The upstream fix is reasonable, and it enables the support for unaligned cases. Here, I think we miss a hint for the pattern. This can either be:

Add a mode to upstream patterns that assumes that stores are always aligned. Then it is user's responsibility to tile it correct.
We need an integer range analysis that identify if the flattened index is an aligned case or not. If so, we can always convert it to vector.bitcast and do the store. Otherwise, we'll need to support it separately.

I don't know how to achieve (2) at the moment, maybe ValueRange analysis can help. I only use it for querying upper_bound. Let me take a look if it can check if a value is a multiple of something or not.
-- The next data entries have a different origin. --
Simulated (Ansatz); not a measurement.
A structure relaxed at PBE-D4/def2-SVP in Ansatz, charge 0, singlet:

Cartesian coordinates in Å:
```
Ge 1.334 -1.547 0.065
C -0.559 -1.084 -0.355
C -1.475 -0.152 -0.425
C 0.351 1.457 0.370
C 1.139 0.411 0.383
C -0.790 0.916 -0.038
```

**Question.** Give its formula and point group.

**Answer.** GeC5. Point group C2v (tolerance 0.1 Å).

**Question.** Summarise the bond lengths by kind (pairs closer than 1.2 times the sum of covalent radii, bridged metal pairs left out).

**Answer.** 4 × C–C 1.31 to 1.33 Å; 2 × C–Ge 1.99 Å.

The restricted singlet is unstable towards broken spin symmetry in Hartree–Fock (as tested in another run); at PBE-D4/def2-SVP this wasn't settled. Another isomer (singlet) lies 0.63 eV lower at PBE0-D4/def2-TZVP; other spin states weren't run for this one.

In IREE, we have util.int.assume op that tells you if it can be divisible by udiv or not.

https://github.com/iree-org/iree/blob/5140464cee7635eda92fdbbff7df580e37a44652/compiler/src/iree/compiler/Codegen/Common/test/block_dynamic_dims.mlir#L14-L17

May 30 '25 04:05 hanhanW

Okay, I think upstream may not support this. To fix it properly in IREE, I think we should move some patterns back to IREE and use TensorDynamicDimAnalysis to get the information. We can prioritize the IREE patterns in this case.

May 30 '25 04:05 hanhanW

yeah, especially for stuff like this I just assume (hah) upstream doesn't support what we need in conjunction with our better type support and assume ops.

really good detective work on this - very tricky interactions!

May 30 '25 04:05 benvanik

@lialan may be busy on other stuff. Assigning it to me for now, and I can find someone or me to work on it. (cc @MaheshRavishankar )

May 30 '25 04:05 hanhanW

We could also get around to adding align = N to vector.load and vector.store and such, which is @efric (and then an absent align = or an align = 0 would mean we need the unaligned case)

May 30 '25 06:05 krzysz00

Another thing that can be done upstream is to put the slow and the fast cases in two arms of an if statement and let integer range analysis clear off the slow path.

This is what got done for the buffer OOB stuff

May 30 '25 06:05 krzysz00

We could also get around to adding align = N to vector.load and vector.store and such, which is @efric (and then an absent align = or an align = 0 would mean we need the unaligned case)

I'd prefer not using this approach atm, because we can get all the needed information from IR. I can be convinced if there are other use cases.

Another thing that can be done upstream is to put the slow and the fast cases in two arms of an if statement and let integer range analysis clear off the slow path.

I'm not sure how integrate range analysis works with upstream patterns. It seems like the analysis should only be run once because of efficiency. Then we collect the ops and apply the transform. Also, the analysis is only available in IREE, so I'm not sure how they can be connected.

Anyway, I think we have a solid plan, and we can fix it if someone pick this up.

May 30 '25 06:05 hanhanW

Agreed RE upstream analysis interaction - I think we could provide interface implementations if upstream uses them that distills the info (I don't think we do). The particular benefit of the util.assume.int op is the correlation between independent SSA values ("if A is udiv=4 then B is udiv=8" or "if A is umin=8 then B is umin=16"). We can do a lot more with that (@qedawkins specialization is an example - specializing just for the sets of assumptions vs the full combinatorial explosion of them). We should probably plan on keeping anything important relying on analysis on the IREE side but exposing what we can (the union/intersection of all our assume pairs exposed as a single value range).

May 30 '25 06:05 benvanik

I'm not sure how integrate range analysis works with upstream patterns. It seems like the analysis should only be run once because of efficiency. Then we collect the ops and apply the transform. Also, the analysis is only available in IREE, so I'm not sure how they can be connected.

Integer range analysis lives upstream - the only thing that doesn't is divisibility analysis, and that should be fairly easily upstreamable

And even if integer range analysis doesn't work, having the pattern gener9ate

if (linearrI4Index % 2 == 0) { fastPath } else { slowPath }

instead of just generating slowPath in cases where the divisibility isn't statically obvious will allow LLVM to take care of it

May 30 '25 06:05 krzysz00